Big players aiming for stop losses?

do you guys think that the big players manipulate the market to make the price hit stop losses that forex traders place?

I often wonder if they create fakeouts - where you get a strong candle and it looks like a breakout and then it reverses and moves quickly in the other direction.

Buyers always want a better price…lets say a coming up move seems obvious, but buyers have not acumilated many longs. They like to spike price down to gather up more positions at a lower price…then it takes off. I think hitting stops is just an added bonus. (same thing in the opposite direction too of course).

I read somewhere that a 0.5 billion trade doesn’t make a ripple in the market. If that’s true it would take some serious capital for brokers to be able to move the market in the opposite direction of their clients to trigger their stops.

One guy told me he worked for a bucket shop, and actually had a separate key pad to markup or down price for clients. Happens all the time, spikes on one broker and not the other.

I wouldn’t be surprised if smart money marked price in a manner to shake out people on the wrong side of the market. They don’t know you so they don’t care if you lose money. In other words, expect them to gun for stops to bolster their positions and plan your strategy around it.

It’s quite possible that marking price up or down can happen during a time where there is low volume. The daily turnover is in the trillions, but I would suspect a SINGLE trade of $500,000,000 in only a single pair would affect the market temporarily.

i don’t think this is done to be honest. i think it’s a myth thats circled forex forums for too long

I guarantee you that stop running is done by big players in the markets. It may not be done by retail brokers in anywhere near the way it’s been suggested, but it definitely happens in the inter-bank market. It happens in all the markets, and always has done. Ask any futures pit trader and they’ll tell stories about trades making runs at levels they know there are clusters of stops sitting at. That said, it takes some power to be able to make the market move like that and there’s no guarantee of things working out profitably.

John (rhodytrader) is exactly right.

Here on this forum, the subject of stop-hunting comes up regularly, every few months.

Here’s more on the point John was making, from a discussion posted here last June — 301 Moved Permanently

if you notice that before price makes a large break eitherway, price typically does the opposite first… sucks you into a bull / bear trap and then bye bye…

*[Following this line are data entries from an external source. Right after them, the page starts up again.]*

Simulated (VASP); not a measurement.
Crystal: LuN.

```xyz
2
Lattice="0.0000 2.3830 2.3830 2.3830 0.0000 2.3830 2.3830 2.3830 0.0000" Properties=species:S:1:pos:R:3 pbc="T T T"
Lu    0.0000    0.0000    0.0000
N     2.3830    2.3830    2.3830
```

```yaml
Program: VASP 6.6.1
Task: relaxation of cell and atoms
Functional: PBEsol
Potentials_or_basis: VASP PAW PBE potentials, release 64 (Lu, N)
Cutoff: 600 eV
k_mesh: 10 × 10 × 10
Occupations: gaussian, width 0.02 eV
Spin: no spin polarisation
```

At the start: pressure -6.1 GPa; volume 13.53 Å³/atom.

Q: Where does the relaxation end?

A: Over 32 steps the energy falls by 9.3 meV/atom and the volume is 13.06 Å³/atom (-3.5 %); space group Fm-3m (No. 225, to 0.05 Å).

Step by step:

If that were true you could trade on the premise that there will be regular erroneous spikes and set buy limit orders much lower than the trend and therefore hit a nice trade everytime the broker introduces a sl hunting spike.

I notice that mostly before news. I attributed it to the closing out of positions prior to the announcement, instead of a more malicious act.

lol, I would not atempt to make a method based on that.

Now if you want to talk about news…from my VSA view, I see why news reaction will initially spike one way, only to be bought or sold into so it soon reverses to a large move the other way. I look at the reaction the inital news move, NOT the inital move, to see what big money is really doing.

Let’s say big money is positioning for shorts, if the news release is positive, they will let it spike up TO GET BETTER PRICES FOR THEIR SHORTS. It’s acutally very logical, and just happens to kill the noobs who chase price.

Stop Hunting as such is just not possible, it could/can be identified if you had different price quotes form different brokers, simple as that. However it doesn’t mean to say that no broker will rip you off, the point is it is much easier to do this with slippage rather than stop hunting. Stop hunting in itself just doesn’t make sense.

I’m with you PurplePatch.

Stop hunting would show up as strange random spikes that vary from broker chart to broker chart wouldn’t they?

I use a variety of charts, and they vary, but never more than a couple of pips. Nothing more than a different “last” number. One may have a buy, and the other a sell, and that be enough for a very slight difference.

If there’s a spike, I attribute it to a massive sell or buy from the institutional side as opposed to an attempt by my broker to clean me out.

Exactly, another thing I noticed as well is that you only tend to remember the ones where you have been stopped out by 1 PIP and not stayed in by 1 PIP.

this is what I noticed a lot recently. This week I tried to focus on what they would be doing around Non-farm payrolls on Friday so I traded the move each way over a 1 min time frame and made money in both directions. This information was very helpful in knowing how to ‘play the game’.

THANKS GUYS! :smiley:

While it’s true that stop hunting by individual brokers could be easily spotted, the real stop hunting is done at a higher level - in the inter-bank market from which the brokers get their base quotes. As such, you won’t see it in variations in broker quotes.